Power, Policy, and Scale: Inside the State Regulatory Response to Data Center Expansion

Power, Policy, and Scale: Inside the State Regulatory Response to Data Center Expansion

Powering data centers is receiving significant attention at the federal level with the Department of Energy’s Advanced Notice of Proposed Rulemaking, or ANOPR, on large-load interconnections, and with the Federal Energy Regulatory Commission (FERC) gathering input on the proposal. The White House in March of this year announced a Ratepayer Protection Pledge from major tech companies to address data center rate affordability concerns.

However, there is also a plethora of regulatory shifts happening at the state level on bringing power to data centers, and retail rate cost recovery. States, through their public utilities commission (PUC) dockets and legislative enactments, are implementing new policies and laws in response to unprecedented large load additions from data centers.

For example, in Wisconsin and Minnesota, state commissions are considering rate tariffs and electric service agreements (ESAs) whereby data center customers are financially responsible for bespoke generation and storage resources being added by utilities to interconnect and power data centers. The proposed tariffs and ESAs directly allocate new costs to the large customers instead of the typical allocation process of divvying up costs by customer class done through retail rate cases. Having data centers responsible for bespoke resources provides the mutual benefit of expediting new resources, while insulating other customer classes from the associated risks and revenue requirements.

State legislatures across the country are considering, and several have enacted, new authority for PUCs to shift more costs to data centers. Most states have limitations on utilities granting either rate preferences or discriminating against specific customers. Certain legislation provides an exception to those standards and requires PUCs directly allocate certain cost types to data centers. The combination of bespoke resources and new customer class allocation requirements is an attempt to “air gap” residential customers from paying the bulk of new expenses associated with data centers.

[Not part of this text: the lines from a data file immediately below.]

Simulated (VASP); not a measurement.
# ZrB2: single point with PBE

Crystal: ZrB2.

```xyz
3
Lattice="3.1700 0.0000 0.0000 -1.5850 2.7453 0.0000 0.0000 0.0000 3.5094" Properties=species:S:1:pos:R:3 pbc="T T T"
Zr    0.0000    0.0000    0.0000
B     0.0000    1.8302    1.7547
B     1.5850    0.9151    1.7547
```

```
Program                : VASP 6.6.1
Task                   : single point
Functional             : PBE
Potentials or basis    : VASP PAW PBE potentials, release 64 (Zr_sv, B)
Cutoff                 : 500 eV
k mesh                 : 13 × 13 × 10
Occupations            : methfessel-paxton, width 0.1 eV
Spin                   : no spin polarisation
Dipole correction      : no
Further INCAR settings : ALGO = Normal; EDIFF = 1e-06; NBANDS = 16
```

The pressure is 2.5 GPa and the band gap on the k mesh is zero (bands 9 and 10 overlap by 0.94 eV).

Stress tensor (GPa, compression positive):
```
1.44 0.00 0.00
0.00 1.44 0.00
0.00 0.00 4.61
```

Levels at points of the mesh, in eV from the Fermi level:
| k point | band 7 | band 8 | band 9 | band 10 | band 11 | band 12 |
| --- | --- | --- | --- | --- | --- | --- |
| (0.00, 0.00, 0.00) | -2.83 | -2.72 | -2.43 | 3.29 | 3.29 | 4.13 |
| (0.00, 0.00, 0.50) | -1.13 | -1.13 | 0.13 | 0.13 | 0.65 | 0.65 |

Another trend across states is that data center developers are bringing not just land and infrastructure improvements, but generation, transmission, and load-modifying resources to interconnect and power the data center site as part of an overall package. Clean energy developers are garnering support from PUCs that are also charged with implementing clean energy standards. A question many state regulators are asking is how utilities will still comply with state policies with this unprecedented load growth. One answer is data center developers are collaborating with host utilities to advance clean energy resources that provide a path to power while complying with state policy and incorporating these into ESAs or other state regulatory dockets. These resources include on-site generation, power purchase agreements, or other market purchases of energy and capacity with associated environmental attributes.

Another example is in Utah, where new legislation provides if the host utility cannot serve the new large load, the data center can procure resources from third-party developers, subject to state regulatory approval. In regulated states, utilities have obligations to reliably serve any customer in their service territory. Utah’s approach provides optionality for both the host utility and the new data center customer for how best to serve large loads.

Another regulatory trend across multiple states, including Indiana, Missouri, and Ohio, is PUC approvals of settlement agreements on individual utility dockets with data center issues. The issues are centered around establishing new large customer classes (for example, for new loads of more than 100 MW), and data center-only tariffs with specific terms and conditions. State commissions’ orders and tariffs set load ramp periods, ESA contract lengths, minimum take-or-pay obligations, security and collateral requirements, exit fees, and other provisions to accommodate large load additions.

State PUCs are also pressing data centers and utilities to consider all forms of backup generation. Conventionally large customers who require on-site backup generation have relied upon diesel generators with limited availability. Projects are being developed that will implement a variety of backup generation resources such as new storage technologies. These resources may be behind the meter or grid-connected, subject to state regulatory approvals demonstrating need.

In planning for data centers, state regulators are utilizing their full regulatory toolbox including integrated resource plans, transmission and distribution planning, demand response programs, and siting and public interest determinations for new generation, storage, and high-voltage transmission resources. In numerous states, PUCs are expediting their processes to meet the demanding power needs of data centers. In Texas, Senate Bill 6 requires standards and rules for data center interconnections and co-location with generation, curtailments during certain events, new demand response programs, and revised cost allocation.

Finally, state regulators and legislatures are requiring additional compliance reporting for data centers for energy and water usage. A few states are considering going beyond just compliance reporting to mandating specific data center cooling systems that would reduce water consumption and mitigate other environmental impacts. All told, while many of the headlines on data centers are federally driven, state utility commissioners and state legislators are debating and deciding policies and legislation that are significantly altering the data center regulatory landscape.

David R. Moeller is an energy regulatory attorney with Fredrikson & Byron P.A. Moeller advises utilities, developers, large energy users, and infrastructure investors on complex regulatory matters before state and federal utility commissions.